Former President of Maldives and opposition leader Mohamed Nasheed has reportedly been dragged into court by the police to face terror charges for ordering the arrest of a top judge while in office in January 2012.
Nasheed, who was arrested on Sunday, complained of being manhandled by the police after he had ignored previous attempts at preventing him from speaking to the press outside the court, reported the BBC.
He was denied bail and later seen with his arm in a sling.
His Maldivian Democratic Party condemned the "blatant denial of due process" by the Maldives prosecutor-general and called for his immediate release.
The court has given him three days to appoint a lawyer.
The report quoted his adviser as saying that he wanted to appeal but faced bureaucratic obstacles in doing so.
Maldives Foreign Minister Dunya Maumoon said that the case pertained to the "kidnapping and abduction of an innocent person" and such activities were charged under anti-terror laws in the Maldives legal system.
She added that Nasheed was being kept in custody because he had a "history of avoiding and evading the courts."

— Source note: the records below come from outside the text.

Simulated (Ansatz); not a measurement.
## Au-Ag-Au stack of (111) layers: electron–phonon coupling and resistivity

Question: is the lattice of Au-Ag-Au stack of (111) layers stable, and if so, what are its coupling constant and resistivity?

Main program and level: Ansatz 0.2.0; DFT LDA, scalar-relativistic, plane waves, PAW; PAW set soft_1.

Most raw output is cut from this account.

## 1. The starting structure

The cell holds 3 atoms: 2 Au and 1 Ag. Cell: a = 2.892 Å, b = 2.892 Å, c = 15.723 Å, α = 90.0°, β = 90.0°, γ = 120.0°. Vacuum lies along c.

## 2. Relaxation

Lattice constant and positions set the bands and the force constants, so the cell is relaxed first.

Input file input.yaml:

Nasheed is a former human rights campaigner who served as the first democratically elected President of Maldives from 2008 to 2012 until he was forced to resign amid an army mutiny and public protests over the judge's fate.
He claimed that he was removed by a coup, a claim that was denied by his vice-president, Abdulla Yameen , who replaced him.
Yameen was elected to office in controversial polls in 2013 and is the half-brother of Maumoon Abdul Gayoom, who has been widely accused of autocracy.
The report said that Nasheed's arrest only adds to the growing instability in the country.